Waiting for an Angel

God's Child Taken Home to Change Our World

'Find Your Silver Lining . . .'

--Banner hung at the entrance to the funeral of Stephanie Kuhen, murder victim, age 3.

The funeral was Monday morning. Television crews lined the brick walkway that led to the stone church at Forest Lawn, recording the arrival of dark-suited mourners bearing flowers, of LAPD cops in uniform, and of children, especially children. No one had to be told. This was a story about children.

On his way inside, a young preacher named Gooden stopped to address the cameras. He wore Hush Puppy shoes and carried his Bible tucked under one arm, like a football. He was asked about higher meaning. He spoke of turning corners, of awakening resolve. Stephanie Kuhen--allegedly killed at the hand of gangsters who opened fire on a car that had made a wrong turn onto their dead-end domain--was going to change everything, the preacher said. She would be an "issue" that would dominate the coming presidential elections. She would be "the final straw."

It's time, the preacher said, "to stop talking and to start doing."

"Enough is enough."

Now he said all this with great conviction. And yet, as the preacher spoke of Stephanie Kuhen as a little angel who would help lead the troubled land out of darkness, it was impossible not to recall other angels who had come, and gone, before. There was, for example, Karen Toshima.
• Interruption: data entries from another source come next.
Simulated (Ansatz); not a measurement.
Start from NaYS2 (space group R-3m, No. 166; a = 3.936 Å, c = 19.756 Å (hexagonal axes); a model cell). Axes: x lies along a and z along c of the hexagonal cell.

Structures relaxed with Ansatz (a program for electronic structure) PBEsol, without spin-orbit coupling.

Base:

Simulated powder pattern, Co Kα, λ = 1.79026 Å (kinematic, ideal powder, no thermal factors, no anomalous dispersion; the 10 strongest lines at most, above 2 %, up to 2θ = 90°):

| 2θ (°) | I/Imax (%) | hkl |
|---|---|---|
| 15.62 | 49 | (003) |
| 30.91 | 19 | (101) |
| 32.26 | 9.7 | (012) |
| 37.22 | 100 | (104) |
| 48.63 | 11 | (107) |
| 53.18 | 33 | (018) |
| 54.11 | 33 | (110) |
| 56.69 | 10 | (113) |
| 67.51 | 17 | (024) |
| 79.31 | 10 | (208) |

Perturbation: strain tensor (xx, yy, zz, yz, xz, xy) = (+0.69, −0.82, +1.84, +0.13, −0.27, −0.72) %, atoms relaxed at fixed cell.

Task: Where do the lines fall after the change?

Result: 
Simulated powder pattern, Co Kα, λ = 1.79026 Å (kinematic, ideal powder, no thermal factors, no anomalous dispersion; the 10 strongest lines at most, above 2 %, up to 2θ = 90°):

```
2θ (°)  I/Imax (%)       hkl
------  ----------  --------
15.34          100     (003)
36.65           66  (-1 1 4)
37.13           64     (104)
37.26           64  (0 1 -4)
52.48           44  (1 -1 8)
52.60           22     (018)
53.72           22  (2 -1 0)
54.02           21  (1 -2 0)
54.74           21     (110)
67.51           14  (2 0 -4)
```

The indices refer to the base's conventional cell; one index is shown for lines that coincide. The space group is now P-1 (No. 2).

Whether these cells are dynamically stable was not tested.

Seven years ago, this young woman went for a walk in Westwood and was struck by a stray bullet from a gang battle. For a time, the city was galvanized. Gangs had been gunning at one another for years, but the bloodshed mainly had been contained to neighborhoods more easily ignored, it would seem, than Westwood. Now something would be done. Now, one prosecutor said, everyone would "get off the dime." Now would come the LAPD's Operation Hammer, and a citizens campaign called "Turn the Tide."

A year later, there was Kanita Haley. The 7-year-old was playing baseball in Watts when a bullet from a passing car found her right temple. Back then, in 1989, the age of 7 seemed shockingly young for a drive-by victim. Again, the engines of civic outcry powered up. "There is a great need," a community activist said, "for concern about the level of violence permeating our cities. There appears to be a tolerance that stems from inertia, insensitivity or fear."

And then came Denise Silva and Sabrina Haley, one 3 years old, the other just 18 months. They were slain within two days of each other in April, 1992. Now it was time, the bishop said at the funeral, for the community to come together and turn these two deaths into "a resurrection, a dramatic turning around of the terrible violence of the whole gang culture." And everyone agreed. Enough was enough.

And there was Edgar Evans, 13 years old. And Stephen Coats and Reggie Crawford, both 14. On Halloween night, 1993, they were walking down a Pasadena sidewalk, a block from home, when a carload of gang members ambushed the trick-or-treaters with combat weapons. And so came the calls for gun control, gang crackdowns, something, anything. The police chief had never witnessed such an outpouring: "I sense outrage, anger, frustration and a determination to do something tangible and substantive. . . . If our kids can't walk down a street without being blown away, we are really in trouble. The savagery of this caused people to say, 'Enough is enough.' "


And now there is Stephanie Kuhen. After she was buried Monday the mourners released skyward a clutch of white balloons. These balloons were said to signify "hope." Elsewhere, too, there was talk of the mayor appointing a gang czar, of setting aside a day to mourn fallen children. Calls went out for tougher laws, for renewed police crackdowns, for something, anything.

This search to find a "silver lining" in the slaughter of a 3-year-old can be dismissed, easily enough, as much vapor going nowhere--like the balloons. Certainly, the ghosts of Karen Toshima and Kanita Haley and the rest would suggest the skeptical view. Every year or so, an innocent goes down in a crime that sets a new standard for outrage. Jaws are set. Plans are laid. And then . . .

. . . And then not much of anything changes. Until the next outrage. Which, of course, makes everybody get mad and shout about enough being enough.

That would be a cynic's view. Those who desire a more uplifting exit from the sad death of Stephanie Kuhen might consider this: The response to this killing, however predictable, however futile, even, does demonstrate at least that--against all odds--there are still some people left who have not lost hope, who still believe that, someday, their angel will come. And this hope alone is its own triumph.